About 2/3 of the population in the world meet challenges every single day, and some have to face challenges without having money. Now I have decided to tell you about my experience with meeting a difficult challenge without having a cent in my pocket.
About 47 years ago, I had a 9 year old son named Sofian. He was just like the other boys in the courtyard, he liked to play outside all day long, liked to come up with some funny pranks and he hated to brush his teeth. But there was something that made him feel different in his mind. He felt like an outsider. He felt his friends were worth more than he was. Just because we were poor...
Sofian used to nag us terribly about going to school, every single day. Every time he came home from playing outside with his friends, I had to listen to things such as: “Mommy, I also want to go to school”, “Mommy, why can’t you get me an admission for school?” and “Mommy, why are we poor?!!”

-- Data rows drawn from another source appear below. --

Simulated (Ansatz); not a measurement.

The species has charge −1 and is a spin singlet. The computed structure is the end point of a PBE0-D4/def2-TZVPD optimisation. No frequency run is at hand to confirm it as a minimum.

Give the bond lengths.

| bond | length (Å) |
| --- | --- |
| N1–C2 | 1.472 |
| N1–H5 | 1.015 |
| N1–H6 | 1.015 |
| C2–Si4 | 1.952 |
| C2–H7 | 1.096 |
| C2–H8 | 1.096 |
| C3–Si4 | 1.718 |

I felt horrible. Especially the last sentence used to make me want to vomit. I felt so horrible because I didn’t have any answer for that question. I also thought about that sometimes. But someone once said: ‘A poor man is not he who is without a cent, but he who is without a dream’ but that was a kind of wrong in my situation because I did have a dream, but I also didn’t have a single cent in my pockets. Was I wrong or did I just not understand the quote? Because I am poor!
It’s not a shame to be poor. Poverty is like a punishment for a crime you didn’t commit. People just don’t get it! People used to laugh when Sofian shouted in the stores when we went to buy some cheap stuff, that he also wanted to go to school, wear a uniform and do home work like the other kids his age and I just stood there and watched him for a while, then felt sorry for him and said: “Sofian, I don’t have enough money to buy milk or cucumber, how can I obtain you an admission for school?”
Then we used to go back home quietly with the sound of unknown people laughing and making fun of us two buzzing in the back of the head. And the noise used to wake me from my sleep, too.
I was not happy and I am not happy now either. I am very old now and Sofian... He is dead. Because of poverty, my dear son died at an early age. He didn’t make it. And I know it’s too late, but I regret not asking him why he wanted to go to school so much. Did he feel very different?
But then I think about a brave girl named Khadija Williams. She had a dream and she didn’t give up but struggled for her dream to come true. She didn’t lose faith and that’s how she reached so far. How can somebody believe that a girl who lived among prostitutes and drug dealers could graduate with high honors, and be accepted to more than 20 universities nationwide, just because she wanted to get an education?
Well, I am happy with the way I handled everything and I try not to think about what happened to Sofian, anymore. What is done is done and no one can ever change it.